Military defenders face an invisible threat known as compassion fatigue. The America Bar Association simplifies the definition of compassion fatigue as the “cumulative physical, emotional and psychological effect of exposure to traumatic stories or events when working in a helping capacity, combined with the strain and stress of everyday life.”
Compassion fatigue is not burnout. Rather, those suffering from compassion fatigue are being harmed by the work that they do and often can find themselves experiencing intrusive imagery. Yes, images of trauma can flash into their minds without ever having seen the actual trauma. Repeatedly receiving first hand accounts of trauma from an accused or from interviewing an alleged victim takes its toll. In addition to second-hand reports of trauma, military defenders often are faced with horrific images of child exploitation. Ask any military defender to do so and he will be able to picture in his mind any number of images of child pornography from cases; often the same popular series of photographs shows its way into a number of cases.
Also termed “Secondary Traumatic Stress” (STS), a more precise definition of compassion fatigue is ““natural consequent behaviors and emotions resulting from knowing about a traumatizing event experienced by a significant other—the stress resulting from helping or wanting to help ato those seen in PTSD, i.e., re-experiencing images of the traumas of the person receiving aid, avoidance of reminders of this material, numbing in affect and function, and persistent arousal. Those affected by STS “come to doubt deeply held beliefs about safety, the inherent kindness of others, and [even] intimacy.”

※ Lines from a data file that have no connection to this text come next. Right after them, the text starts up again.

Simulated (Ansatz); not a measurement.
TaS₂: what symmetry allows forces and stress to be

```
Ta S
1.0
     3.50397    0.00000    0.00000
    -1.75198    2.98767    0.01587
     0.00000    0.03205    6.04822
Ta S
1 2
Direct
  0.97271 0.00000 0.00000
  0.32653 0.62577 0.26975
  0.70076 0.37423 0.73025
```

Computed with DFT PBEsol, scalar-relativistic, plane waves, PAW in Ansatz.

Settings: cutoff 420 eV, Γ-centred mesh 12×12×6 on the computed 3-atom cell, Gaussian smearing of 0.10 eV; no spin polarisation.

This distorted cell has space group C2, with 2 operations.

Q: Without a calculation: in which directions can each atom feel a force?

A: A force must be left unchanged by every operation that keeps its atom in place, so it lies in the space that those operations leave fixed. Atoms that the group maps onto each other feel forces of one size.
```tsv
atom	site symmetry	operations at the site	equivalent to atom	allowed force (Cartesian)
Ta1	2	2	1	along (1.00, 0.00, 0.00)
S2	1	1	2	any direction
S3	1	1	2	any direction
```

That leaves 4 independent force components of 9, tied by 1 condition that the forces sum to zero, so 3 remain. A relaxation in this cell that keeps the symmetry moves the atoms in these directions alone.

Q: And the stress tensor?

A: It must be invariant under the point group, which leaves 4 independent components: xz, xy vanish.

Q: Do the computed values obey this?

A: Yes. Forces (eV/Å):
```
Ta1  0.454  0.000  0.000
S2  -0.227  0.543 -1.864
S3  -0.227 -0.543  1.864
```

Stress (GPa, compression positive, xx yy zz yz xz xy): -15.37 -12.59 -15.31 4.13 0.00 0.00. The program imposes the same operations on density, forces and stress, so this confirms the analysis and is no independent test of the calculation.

The military does an abhorrent job of healing its healers, especially among military defenders. The Army JAG Corp’s leaders do little more than provide its approximately twenty Special Victim Prosecutors(SVPs) with an annual one-hour block of instruction about the existence of compassion fatigue. Though I had heard of “vicarious trauma”from a colleague in 2010, I will admit I was skeptical. How could I be impacted by hearing about the trauma of others in the same way that a person would having experienced the actual trauma? Vicarious trauma is a form of post-traumatic stress and can occur after one case or from the cumulative effects of many.
I remember early in my career as a military prosecutor hearing one of the more experienced uniformed defense attorneys refer to himself as “dead on the inside.” Certainly when you have faced repeated accounts of child physical abuse, child sexual abuse, and other traumatic crimes, those in the business of handling violent felony military trials find ourselves leaning on others with shared experiences, recounting our war stories to peers and colleagues. We make inappropriate jokes that among different company would surely bar our presence at future social events. Mostly we do not even realize how a “normal citizen” would recoil at the mention of our experiences. I recall during a weekend between training weeks of the Career Prosecutor’s Coursein 2010, a group of the Army’s first SVPs decided to tour Fort Sumterand as usual we began to share stories of cases. As we spoke in normal tones of voices, those around us must have shuddered in the atrocities we discussed as naturally as the weather or the most recent local football game. Soon, we found ourselves virtually alone on the one side of the vessel. No one wanted to be anywhere within earshot of our conversation.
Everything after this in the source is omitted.